St. Eulalia, J.W. Waterhouse, 1885, Oil on canvas, Tate Gallery, London. WikiCommons .

December 10 marks the Feast day of Saint Eulalia, the Patron Saint of runaways, torture victims and widows. According to Roman Catholic and Orthodox Catholic belief, Eulalia lived in what is now Spain during 304 CE, when Roman Emperor Diocletian ordered that all persons should offer sacrifices to Roman gods. As a devout young Christian, Eulalia found this order to be unjust. In an attempt to keep her safe, Eulalia’s mother moved her to the countryside, however, Eulalia wanted to fight for her beliefs and quickly snuck away during the night. Eulalia ran away to the courts in Merida, where she reproached judge Dacian for the law that required her and others to denounce their faith. She was seized by court guards and was held as Dacian attempted to convert Eulalia.

At first, Dacian offered her flatteries, when that did not work, he threatened her family and then her. When he found that his words did nothing to convince Eulalia to denounce her faith, he ordered her to be tortured 13 different ways, one for each year she was alive. Throughout the unimaginable pain that the torture, which included the tearing of her skin with iron hooks, Eulalia prayed. Finally, Eulalia’s hair was lit on fire and her lungs filled with smoke. It is believed that she passed away from asphyxiation. However, after her death legend has it that a white dove came out of her mouth and it began to lightly snow.
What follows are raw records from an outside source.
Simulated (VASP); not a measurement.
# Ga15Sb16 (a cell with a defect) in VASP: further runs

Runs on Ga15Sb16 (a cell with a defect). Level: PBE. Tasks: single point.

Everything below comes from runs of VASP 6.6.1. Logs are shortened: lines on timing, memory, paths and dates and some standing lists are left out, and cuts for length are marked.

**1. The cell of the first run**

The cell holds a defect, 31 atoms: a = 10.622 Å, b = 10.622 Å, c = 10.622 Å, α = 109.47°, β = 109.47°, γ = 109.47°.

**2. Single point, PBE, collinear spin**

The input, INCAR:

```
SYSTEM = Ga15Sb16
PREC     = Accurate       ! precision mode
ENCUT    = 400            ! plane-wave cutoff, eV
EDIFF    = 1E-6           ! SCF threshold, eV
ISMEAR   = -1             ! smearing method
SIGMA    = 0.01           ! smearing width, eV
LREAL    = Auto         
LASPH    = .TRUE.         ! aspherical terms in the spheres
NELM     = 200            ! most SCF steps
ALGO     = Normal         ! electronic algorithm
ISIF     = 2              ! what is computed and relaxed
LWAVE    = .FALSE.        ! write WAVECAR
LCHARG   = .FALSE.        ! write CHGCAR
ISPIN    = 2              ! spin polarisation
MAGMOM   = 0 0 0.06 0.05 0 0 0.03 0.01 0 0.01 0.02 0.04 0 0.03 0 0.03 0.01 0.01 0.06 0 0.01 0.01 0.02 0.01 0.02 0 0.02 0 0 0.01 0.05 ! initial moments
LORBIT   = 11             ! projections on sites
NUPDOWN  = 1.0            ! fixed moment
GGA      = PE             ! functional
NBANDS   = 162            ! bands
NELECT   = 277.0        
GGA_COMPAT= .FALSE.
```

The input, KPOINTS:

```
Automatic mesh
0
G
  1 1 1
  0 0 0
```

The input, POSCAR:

While the tragic end of Eulalia’s life is troubling, we can learn a lot from her life. Eulalia was provided with several opportunities to back down and to stay quiet when she saw injustice taking place. Despite her young age, Eulalia was not intimidated by a loud, angry, violent man, instead she held true to her beliefs. Regardless of our own religious beliefs, Eulalia’s story reminds us to stand up for ourselves and others when unjust laws are implemented.